Of course, it’s a Heraclitean war that is phrased best by Cormac McCarthy: “war is God,” which I think is also inescapable and is very close to what you’re saying.
I would maybe just add one thing. It’s basically total endorsement for your take on this whole question, which is that I think there’s this really interesting theological development happening at the moment in Western Christianity towards actually seriously recognizing that Elohim, the first name for God in the Bible, is a plural noun.
Vincent Lê: So we’re still dealing with a divine that’s closer to multiplicity than traditional conceptions of unity or the One. I guess you already get that with the trinity as well to a certain extent.
Nick Land: Yes, trinitarianism is extremely interesting. We could replay a lot of this and we probably are running out of time, so we won’t do that in depth. But the big Kantian problem is the fact that, when he tries to get beyond the empirical ego, going backstage—back into whatever, back into the outside, back into death, back into the noumenal subject—he falls back upon the transcendental unity of apperception. As if unity was not itself an idol. The fact that Kant has no strict entitlement to the category of unity to operate at the transcendental—that’s the whole of Deleuze actually, I think, in essence.

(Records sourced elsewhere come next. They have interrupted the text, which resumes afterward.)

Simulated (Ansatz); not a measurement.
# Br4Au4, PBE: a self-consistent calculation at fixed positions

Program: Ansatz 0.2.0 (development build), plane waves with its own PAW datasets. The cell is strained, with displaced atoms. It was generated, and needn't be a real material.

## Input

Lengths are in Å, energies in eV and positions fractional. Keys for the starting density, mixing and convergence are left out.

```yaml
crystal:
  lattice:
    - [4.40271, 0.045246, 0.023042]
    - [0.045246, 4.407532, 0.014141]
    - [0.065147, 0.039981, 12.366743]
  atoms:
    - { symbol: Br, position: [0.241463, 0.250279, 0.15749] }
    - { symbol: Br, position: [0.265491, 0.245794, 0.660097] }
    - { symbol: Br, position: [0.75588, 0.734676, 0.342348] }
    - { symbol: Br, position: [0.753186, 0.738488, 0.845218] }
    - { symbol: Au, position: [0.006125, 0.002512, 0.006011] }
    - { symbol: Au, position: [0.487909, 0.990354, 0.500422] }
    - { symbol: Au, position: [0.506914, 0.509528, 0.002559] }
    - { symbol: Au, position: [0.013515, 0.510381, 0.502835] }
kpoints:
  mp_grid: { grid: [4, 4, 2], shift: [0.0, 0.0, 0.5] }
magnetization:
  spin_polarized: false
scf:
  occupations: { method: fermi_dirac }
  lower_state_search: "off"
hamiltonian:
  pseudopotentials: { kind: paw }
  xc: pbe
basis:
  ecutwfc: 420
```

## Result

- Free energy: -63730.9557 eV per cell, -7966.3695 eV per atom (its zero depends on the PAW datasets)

You know, I think that there’s a whole bunch of very important theological developments, religious developments, happening at the moment. But what I think is extremely important is this trend towards treating the only recognition as the King James Version, the authorized version of the Bible as inspired scripture in the strongest sense of that. Once you go there—and obviously I think there’s a whole battle that’s being carried out by all these other people, very interestingly. I think it’s extremely important. But once you go there, extremely important things happen. And one of the important things that happens is that the word God in the King James Version of the Bible is not the translation of Jehovah. It’s the translation of Elohim. So, by our scriptural tradition, when we say we believe in God, we are not committing ourselves to a simple monotheism. On the contrary, when you go through that whole circuit of inspiration, scripture, whatever, it’s like all of it is not made for a unitary being. In the King James Version of the Bible, that’s Lord, the Lord, whatever. Sometimes Jehovah. God is Elohim, which is plural. So I don’t think that we know. I think that there’s a point where a certain kind of fundamentalism is actually complicating. It’s not that, in scriptural fundamentalism, we actually know what that is taking us to. I don’t think we do know what that is taking us to. That’s taking us to something much weirder than we think. And all that is problems and all that is fate and all that has to happen and is happening.
Vincent Lê: Maybe that’s a good note to end it on.
Nick Land: Yeah, I’ve had you for like—what is it now—four hours. Or am I exaggerating? Anyway.
Vincent Lê: Yeah, close. Thanks so much for having this conversation. I kind of wanted to give a bit of an overview of many aspects of your work and sort of ask some questions that I’ve always wondered about, which I’ve been able to do. So I hope it wasn’t too pedestrian for you.
It also would be great to someday have another conversation where we narrow in a more laser focused way on certain aspects of your work that I’ve been trying to extrapolate in I think somewhat new directions, which might be more interesting and maybe surprising for you. For example, the essay that I wrote for Anna’s book, Machine Decision is Not Final.
Nick Land: Yeah.
Vincent Lê: That was really an attempt to extrapolate some of the stakes and consequences of—I mean, it doesn’t actually discuss you directly. But in some ways, I see it as an attempt to extrapolate the stakes and consequences of your two short blogposts on anti-orthogonality and the will to think. I do it by pitting Nietzsche against the orthogonalists like Bostrom, but also the neorationalists like Reza. And that essay is very much actually just an excerpt from my PhD thesis, which was trying to systematize that. So, yeah, it would be interesting to discuss that someday. In any case, it’s great to finally sort of meet almost face to face, and, yeah, thanks so much for your time.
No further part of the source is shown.